New Zealand launches mouse eradication scheme

File image of mice Image copyright Laurana Serres-Giardi
Image caption Mice were introduced to the islands by human activity in the 1800s

New Zealand has launched an ambitious programme aimed at ridding its remote Antipodes Islands of over 200,000 mice.

Dubbed the "Million Dollar Mouse" project by the country's Department of Conservation, the aim is to exterminate the mice and restore the ecological balance on the volcanic sub-Antarctic islands which form part of New Zealand territory. An eradication team has left the South Island city of Dunedin, and expect to be on the main island for up to five months as helicopters spread rodent bait, the Otago Daily Times says.

The team admit that there's a chance that they might not even get onto the inhospitable island, as they're travelling there just as the southern hemisphere winter approaches - and there's no accommodation on the island for them to take shelter. "This is really pushing the boundaries-type stuff," Stephen Horn of the Department of Conservation tells the Otago Daily Times. "There will be an emergency doctor coming from Australia and at least 11 people will be sleeping in tents for the first few weeks.'' The team's first task will be to build aircraft hangars to shelter the helicopters from the weather, Horn says.
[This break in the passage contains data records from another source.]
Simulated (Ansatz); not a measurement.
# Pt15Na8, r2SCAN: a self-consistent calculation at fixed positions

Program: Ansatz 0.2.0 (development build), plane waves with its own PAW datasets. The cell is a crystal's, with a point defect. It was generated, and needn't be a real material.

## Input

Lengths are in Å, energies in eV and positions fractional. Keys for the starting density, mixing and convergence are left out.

According to Radio New Zealand, the mice were probably introduced to the Antipodes Islands - which lie some 820 km (510 miles) south-east of New Zealand - by shipwrecks or sealing ships in the 1800s, and have wrought ecological havoc there ever since. They've wiped out at least two insect species, damaged plant and wildlife ecosystems, and pushed seabirds to breed on nearby mouse-free island and rock stacks.

The whole project will cost rather more than one million dollars, with the budget somewhere in the region of NZ$3.9m (US$2.6m; £1.8m), including donations from the public and the World Wildlife Fund.